Mel, do you have any questions on that?

Leffler

No.

Riley

I have a sort of global question about Congress and any interactions that you might have had with Congress, particularly in the post-9/11 period before you go to Turkey. There’s a sort of sense of unity of purpose nationally immediately after 9/11. How fast does that fade on Capitol Hill, from your perspective?

Edelman

You know, I didn’t have much direct dealing with the Congress when I was in OVP, other than if I happened to be involved in a meeting that the Vice President was having for one reason or another. I remember meeting with him with some members of Congress, Norm Dicks and a bunch of others, in the fall of 2002 after the President’s UN speech when the Vice President was talking to them about the intelligence that we had on the WMD program.

Riley

Right.

Edelman

That’s about the time that the NIE [National Intelligence Estimate] is coming out and all of that. My sense is there are two things that sort of fray—well, three things that fray the unity, if you will. One is Bush and Cheney made a conscious decision to act as if they had a popular mandate for their policies, despite having lost the popular vote in the election, the election having been so contested.
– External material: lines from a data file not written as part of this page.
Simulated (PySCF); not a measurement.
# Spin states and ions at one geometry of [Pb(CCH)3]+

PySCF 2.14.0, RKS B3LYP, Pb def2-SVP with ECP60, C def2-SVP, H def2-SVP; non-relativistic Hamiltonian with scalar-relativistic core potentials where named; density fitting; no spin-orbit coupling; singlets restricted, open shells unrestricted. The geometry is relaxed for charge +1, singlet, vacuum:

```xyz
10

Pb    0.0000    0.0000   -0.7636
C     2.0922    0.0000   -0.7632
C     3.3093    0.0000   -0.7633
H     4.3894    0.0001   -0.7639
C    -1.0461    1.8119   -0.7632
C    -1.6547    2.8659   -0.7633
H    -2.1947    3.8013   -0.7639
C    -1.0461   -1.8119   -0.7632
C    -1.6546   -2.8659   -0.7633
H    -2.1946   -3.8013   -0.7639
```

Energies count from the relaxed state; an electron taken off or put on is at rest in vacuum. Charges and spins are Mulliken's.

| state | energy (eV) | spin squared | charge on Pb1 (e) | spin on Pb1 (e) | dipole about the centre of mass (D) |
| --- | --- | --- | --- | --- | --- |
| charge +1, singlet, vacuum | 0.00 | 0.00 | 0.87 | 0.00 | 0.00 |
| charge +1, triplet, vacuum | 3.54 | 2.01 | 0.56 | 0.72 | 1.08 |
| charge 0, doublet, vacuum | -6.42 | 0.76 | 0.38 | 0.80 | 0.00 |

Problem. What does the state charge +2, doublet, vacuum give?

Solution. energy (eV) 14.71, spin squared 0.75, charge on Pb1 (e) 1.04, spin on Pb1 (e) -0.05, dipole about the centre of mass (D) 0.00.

I think there were a lot of Democrats in the Congress who never really accepted the legitimacy of Bush as President, and were hoping that this would be reversed in 2004. They had every reason to believe that for a variety of reasons they would be in much better competitive positions in 2004.

Riley

Sure.

Edelman

After 9/11, there is this sort of, as you say, rallying factor, but it starts I think to dissipate pretty quickly because of the 2002 election cycle, in which I think the Democrats were actually quite shocked by the fact that instead of losing seats, we picked up a couple of seats in the Senate, and the House was pretty much a wash, if I recall correctly. But Democrats don’t make any big gains. There are a lot of very rough campaigns. There was the Max [Joseph Maxwell] Cleland campaign in Georgia, and the other real shocker I think was when [Paul] Wellstone dies in the plane crash and Walter Mondale briefly replaces him and then gets beat by Norm Coleman. So I think there’s that shock to the system.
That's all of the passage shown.